As discussed above, all previous experimental and theoretical studies of GP effects in chemical reactions have been performed at thermal energies. Remarkable experimental progress in recent years in cooling and trapping molecules at cold (<1 K) and ultracold (<1 mK) temperatures has opened up an entirely new energy regime23,24,25,26. At ultracold collision energies chemistry often becomes quantum-enhanced due in part to the very large de Broglie wavelengths, quantum tunnelling and quantum threshold effects. In the ultracold limit, the rate coefficients obey the Bethe–Wigner threshold laws27,28 and approach a finite non-zero value in the zero temperature limit. For many reactions, the ultracold rate coefficient can often be larger than its value at thermal energies. A natural question to ask is ‘Can GP effects become enhanced at ultracold collision energies?’. At ultracold collision energies only a single partial wave (s-wave) contributes to the reaction so that the cancellation of GP effects over the partial wave sum cannot occur as it does at thermal energies and the scattering is isotropic. In contrast to the situation discussed above for H+H2 at thermal energies, the direct and looping contributions to the cross-sections scatter into the same angular region with the potential for significant interference. For reactive collisions in which the direct and looping contributions are of similar magnitude, the interference term (depending on its sign and magnitude) can effectively turn on or turn off the reaction entirely. Since the GP changes the sign of the interference term between the direct and looping contributions, it can effectively control the reaction.
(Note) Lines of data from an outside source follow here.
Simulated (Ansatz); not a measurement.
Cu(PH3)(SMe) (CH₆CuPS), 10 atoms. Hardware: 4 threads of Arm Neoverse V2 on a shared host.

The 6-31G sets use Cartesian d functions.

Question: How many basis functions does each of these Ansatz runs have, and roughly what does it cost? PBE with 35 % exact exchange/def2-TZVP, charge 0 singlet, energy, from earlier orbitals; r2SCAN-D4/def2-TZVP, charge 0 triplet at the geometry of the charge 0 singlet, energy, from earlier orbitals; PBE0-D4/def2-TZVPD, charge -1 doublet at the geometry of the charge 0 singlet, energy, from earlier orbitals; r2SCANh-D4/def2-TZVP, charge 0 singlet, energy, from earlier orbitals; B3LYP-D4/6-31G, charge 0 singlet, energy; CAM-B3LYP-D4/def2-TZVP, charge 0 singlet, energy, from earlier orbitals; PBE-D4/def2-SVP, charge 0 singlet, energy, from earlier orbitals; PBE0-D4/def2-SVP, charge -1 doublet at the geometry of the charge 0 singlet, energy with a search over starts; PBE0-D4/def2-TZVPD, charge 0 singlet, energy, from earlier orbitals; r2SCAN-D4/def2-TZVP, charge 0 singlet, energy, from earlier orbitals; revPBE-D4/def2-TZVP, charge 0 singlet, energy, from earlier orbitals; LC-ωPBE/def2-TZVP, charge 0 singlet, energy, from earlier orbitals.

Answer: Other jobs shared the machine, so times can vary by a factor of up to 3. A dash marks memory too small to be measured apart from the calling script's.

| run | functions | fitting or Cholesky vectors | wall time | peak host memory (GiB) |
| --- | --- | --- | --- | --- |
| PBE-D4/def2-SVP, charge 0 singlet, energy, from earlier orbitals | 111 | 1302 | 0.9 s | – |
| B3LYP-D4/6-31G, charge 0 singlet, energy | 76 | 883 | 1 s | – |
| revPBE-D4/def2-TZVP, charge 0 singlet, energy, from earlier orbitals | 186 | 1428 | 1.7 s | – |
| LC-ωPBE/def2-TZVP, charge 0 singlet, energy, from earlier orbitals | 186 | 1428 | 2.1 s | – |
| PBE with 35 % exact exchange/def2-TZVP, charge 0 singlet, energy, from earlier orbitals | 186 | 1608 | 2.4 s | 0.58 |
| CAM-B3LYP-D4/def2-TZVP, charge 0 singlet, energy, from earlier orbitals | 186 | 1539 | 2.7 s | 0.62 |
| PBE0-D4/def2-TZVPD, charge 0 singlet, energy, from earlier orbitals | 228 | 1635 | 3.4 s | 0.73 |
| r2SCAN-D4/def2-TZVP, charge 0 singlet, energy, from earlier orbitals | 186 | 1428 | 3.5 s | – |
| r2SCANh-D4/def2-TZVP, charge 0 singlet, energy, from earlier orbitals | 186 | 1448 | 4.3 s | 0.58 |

We report here theoretical predictions of GP effects in ultracold chemical reactions. Specifically, large GP effects are predicted to occur in ultracold chemical reactions, for which: (a) the relevant Born–Oppenheimer adiabatic electronic PES exhibits a CI, (b) the direct and looping contributions to the scattering amplitude are of similar magnitude and (c) their phases are quantized (or nearly so). These three conditions are readily met in the experimentally relevant O+OH (v=0, j=0)→H+O2 (v′, j′) reaction, which will serve as our prototypical system. For this reaction, it is shown that the GP can enhance or suppress the rotationally resolved reaction rates by nearly two orders of magnitude. The OH radical has been cooled and trapped using the buffer gas and Stark decelerator techniques29,30,31, and successful experiments on evaporative cooling of OH have recently been carried out32. Numerous experimental and theoretical studies of collisions involving OH molecules in the cold and ultracold temperature regimes have been reported in recent years, and the O+OH reaction continues to be the topic of considerable experimental and theoretical investigations33,34,35,36,37,38,39,40.

Results

The interference mechanism

A two-dimensional (2D) slice of the three-dimensional electronically adiabatic ground state 2A′′ PES for the HO2 molecule is plotted in Fig. 1. Most notable are the two deep symmetric wells (≈−26,000 K relative to the bottom of the H+O2 asymptote), which correspond to the bound HO2 complex. Three CIs are also clearly visible: one occurs for T-shaped or C2v geometries (that is, O–H–O) and the other two occur at collinear geometries (that is, H–O–O and O–O–H). In the present treatment, we consider GP effects due to the C2v CI. The scattering methodology for including GP effects due to collinear CIs is under development41. The reaction is exoergic (by 8,100 K) and proceeds along a barrierless reaction path through the deep potential well. The total available energy for the ultracold collision is that of the reactant OH (v=0, j=0) state, which is ≈9,400 K relative to the bottom of the asymptotic product H+O2 well. The minimum energy of the C2v CI lies at ≈22,000 K and the maximum energy encountered along the minimum energy pathway (MEP) encircling the C2v CI is ≈580 K (ref. 42). Thus, even though the ultracold collision of O+OH initiates with a tiny kinetic energy (1 μK), the total energy (≈9,400 K) is much larger than the maximum energy encountered along the MEP around the CI (≈580 K). Thus, the CI can be easily encircled, and the direct and looping contributions to the scattering amplitude can have similar magnitudes (see Fig. 2). In general, the encirclement of a CI at ultracold collision energies does not require the reaction to be exoergic (although that is often a favourable situation). Endoergic reactions as well as reactions with an entrance barrier can still exhibit favourable encirclement of a CI at ultracold collision energies, provided the reactant state is in a suitably high vibrationally and/or rotationally excited state (and with total energy still well below the energy of the CI).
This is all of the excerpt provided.